However, the accountant’s notes presently project what we consider a complete misunderstanding of the distinctly different nature and purpose of the CHCA and the fund.  As presently written it reads: “The Organization (fund) is affiliated, through common management, with the Chestnut Hill Community Association, a membership organization.”  In actuality that is totally incorrect, for by design the fund has entirely different management in the trustees who are to manage the investments and control disbursements of earned income, and cannot hold a common position on the CHCA board or within its administration. It seems apparent the current accountant misunderstands the very fundamental distinction how a tax-free endowment trust must operate at complete arm’s length from the association.  Details regarding the Trust Declaration and the names of trustees should be part of this report.

One can read those statements on the CHCA website. What has been reported above is only the result of a fundamental overview of the statements as presented and filed.  We have concerns that go beyond those aspects that only a qualified expert can answer.
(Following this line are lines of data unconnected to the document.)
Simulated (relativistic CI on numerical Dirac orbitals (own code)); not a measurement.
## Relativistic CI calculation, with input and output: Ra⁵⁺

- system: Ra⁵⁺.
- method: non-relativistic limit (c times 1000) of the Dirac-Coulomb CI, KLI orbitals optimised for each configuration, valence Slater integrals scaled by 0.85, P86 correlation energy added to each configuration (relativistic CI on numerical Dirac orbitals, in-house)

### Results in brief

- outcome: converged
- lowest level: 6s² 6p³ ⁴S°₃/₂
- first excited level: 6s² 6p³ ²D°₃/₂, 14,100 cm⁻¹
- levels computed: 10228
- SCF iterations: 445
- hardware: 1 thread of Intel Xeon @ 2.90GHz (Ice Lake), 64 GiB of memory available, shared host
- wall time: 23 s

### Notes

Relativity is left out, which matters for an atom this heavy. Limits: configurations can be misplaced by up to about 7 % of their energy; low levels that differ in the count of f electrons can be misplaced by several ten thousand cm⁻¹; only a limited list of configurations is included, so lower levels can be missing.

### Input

It should be pointed out that both the Oversight Committee and the (2006/2007) Executive Committee strongly recommended that a new and more qualified accountant perform this work.

An independent auditor with no local ties was interviewed, furnished verification of his experience with non-profit/for profit companies, examined the CHCA records, and then provided a competitive estimate to complete the unfinished audits.  He received Board authorization to proceed in April, 2007.  Because the annual election creates both a new board and a new administration of officers, the outgoing President agreed, in May at the 11th hour, to allow the new president and treasurer  to have time to examine both the reports of the Oversight Committee and the financial records before resuming the contract with the new auditor.

Without the new president or the treasurer meeting with any member of the Oversight Committee, and without even reading the exhaustive March 2007 Oversight Committee Report (available on www.chestnuthilllocal.com, archives March 29, 2007 issue), by June 2007 they support a full-fledged internally-generated effort to stop the March 31, 2006 audit examination  and the Oversight Committee was voted out of existence by a small margin — a year short of  its approved time frame.

One must question why so much effort has been expended to stop the March 31, 2006 audit from being prepared by other than insider control. Immediately following was the one-year early dissolution of the Oversight Committee by narrow vote. Why?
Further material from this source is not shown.